Brokering that deal has been huge towards safeguarding and developing the club's future.
The resilience of 'the Town' has been visible everywhere. They have managed to keep winning, to keep on keeping on.
They have never known anything else. When Portlaoise won their last Leinster title in 2009, it came shortly after the tragic death of one of their best young players, Peter McNulty.
A remarkable closeness has always sustained this group in the face of tragedy.
Adrian Kelly's mother, Gretta, passed away suddenly before the 2013 Leinster quarter-final against Longford Slashers.
A few days later, Portlaoise came back from eight points down in the second half to win in extra-time. One of the game's decisive late scores was kicked by Kelly.

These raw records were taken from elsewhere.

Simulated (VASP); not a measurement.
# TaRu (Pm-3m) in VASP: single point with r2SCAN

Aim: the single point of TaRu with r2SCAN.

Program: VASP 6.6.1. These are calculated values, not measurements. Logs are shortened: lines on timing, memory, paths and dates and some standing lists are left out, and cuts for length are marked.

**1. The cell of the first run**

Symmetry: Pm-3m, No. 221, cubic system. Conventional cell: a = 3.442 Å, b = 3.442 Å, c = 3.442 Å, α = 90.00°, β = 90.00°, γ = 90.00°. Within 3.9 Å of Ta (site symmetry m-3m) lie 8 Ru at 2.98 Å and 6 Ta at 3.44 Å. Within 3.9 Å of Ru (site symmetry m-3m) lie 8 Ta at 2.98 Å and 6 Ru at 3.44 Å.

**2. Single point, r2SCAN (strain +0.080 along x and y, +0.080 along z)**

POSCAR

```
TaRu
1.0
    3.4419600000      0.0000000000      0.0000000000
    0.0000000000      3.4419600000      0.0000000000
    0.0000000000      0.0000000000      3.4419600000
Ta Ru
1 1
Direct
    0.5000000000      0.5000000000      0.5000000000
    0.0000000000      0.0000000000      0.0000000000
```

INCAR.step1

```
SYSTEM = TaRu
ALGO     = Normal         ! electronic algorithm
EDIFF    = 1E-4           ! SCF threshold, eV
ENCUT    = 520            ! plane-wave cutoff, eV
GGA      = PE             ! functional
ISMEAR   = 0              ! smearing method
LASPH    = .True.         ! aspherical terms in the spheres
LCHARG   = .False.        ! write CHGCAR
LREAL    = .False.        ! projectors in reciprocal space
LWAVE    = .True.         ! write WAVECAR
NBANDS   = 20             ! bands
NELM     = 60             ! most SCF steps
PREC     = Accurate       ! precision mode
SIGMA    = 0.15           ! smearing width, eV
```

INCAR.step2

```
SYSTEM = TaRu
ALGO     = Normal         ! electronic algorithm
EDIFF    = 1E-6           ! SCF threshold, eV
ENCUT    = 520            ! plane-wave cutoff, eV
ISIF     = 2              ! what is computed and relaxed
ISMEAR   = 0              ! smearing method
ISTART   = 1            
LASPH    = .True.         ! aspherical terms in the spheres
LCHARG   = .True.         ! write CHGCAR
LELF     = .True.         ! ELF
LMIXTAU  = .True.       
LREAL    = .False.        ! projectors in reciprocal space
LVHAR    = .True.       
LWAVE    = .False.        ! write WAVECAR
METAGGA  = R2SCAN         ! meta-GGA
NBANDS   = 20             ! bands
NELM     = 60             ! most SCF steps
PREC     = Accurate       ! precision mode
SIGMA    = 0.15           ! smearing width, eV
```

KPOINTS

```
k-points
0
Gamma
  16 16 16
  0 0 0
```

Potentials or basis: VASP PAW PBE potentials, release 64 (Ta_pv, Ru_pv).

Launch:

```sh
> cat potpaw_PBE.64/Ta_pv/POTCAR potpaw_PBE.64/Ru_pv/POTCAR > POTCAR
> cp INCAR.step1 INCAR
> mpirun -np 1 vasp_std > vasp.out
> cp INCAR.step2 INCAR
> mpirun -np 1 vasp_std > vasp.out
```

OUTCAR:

After retiring from playing last year, Malachy McNulty, Peter's brother, took over the team this season.
The day before they played Sarsfields in the Leinster club championship, his mother Violet passed away. Violet wanted the game to go ahead.
She was buried the morning after Portlaoise had dug deep to eke out a one-point victory against the Kildare champions.
Portlaoise have always had a remarkable spirit but they'll need it on Sunday more than ever against Ballyboden St Enda's.
Despite their domestic dominance, they haven't been able to crack the Dublin champions in the last decade.
Their last win against a Dublin club was against Kilmacud Crokes in 2004. In the meantime, they've lost to St Vincent's (twice), Kilmacud, St Brigid's and Ballymun Kickhams.
On Sunday, Portlaoise will try again. They are underdogs but they believe they can win. Because 'the Town' always do.